They said he was all alone and couldn’t do it…couldn’t bring the crowds for his jalsa within earshot of the Sharif residence at Jati Umra, next to Raiwind, now being maintained at public expense. A security wall round it has been erected at a modest cost of 45 crore rupees, which would be a scandal anywhere else but so used are we are to such egregious loot that we shrug our shoulders and roll our eyes.
But defying cynics and pundits alike the crowds came in their tens of thousands and all the way from Adda Plot, the central point of the rally, to the Motorway some 10 kms away, there was a sea of people all charged up and shouting their heads off.

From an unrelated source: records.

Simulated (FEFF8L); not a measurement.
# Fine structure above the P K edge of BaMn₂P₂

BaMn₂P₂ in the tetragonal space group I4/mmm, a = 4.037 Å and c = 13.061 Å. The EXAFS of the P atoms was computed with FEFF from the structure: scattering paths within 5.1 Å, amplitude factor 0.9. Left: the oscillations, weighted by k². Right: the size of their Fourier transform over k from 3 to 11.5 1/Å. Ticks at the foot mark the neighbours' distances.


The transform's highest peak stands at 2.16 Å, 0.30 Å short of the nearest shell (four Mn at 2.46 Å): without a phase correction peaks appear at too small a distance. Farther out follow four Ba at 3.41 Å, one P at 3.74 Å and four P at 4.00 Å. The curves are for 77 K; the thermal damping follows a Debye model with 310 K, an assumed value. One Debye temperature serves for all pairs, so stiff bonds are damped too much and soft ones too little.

The Sharifs should be worried. The Panama scandal is not going away and Imran is now going for the jugular, as was evident from his fiery speech, acknowledged by many a commentator as one of his best. As noted, the general opinion was that he wouldn’t be able to pull it off. But he has. And not just that, he’s thrown the gauntlet and laid down an ultimatum…saying that unless steps are taken to investigate the Panama scandal involving Nawaz Sharif’s children – the two sons and the bright daughter – he would march on Islamabad and shut down the city. (Mussolini’s march on Rome, at last?)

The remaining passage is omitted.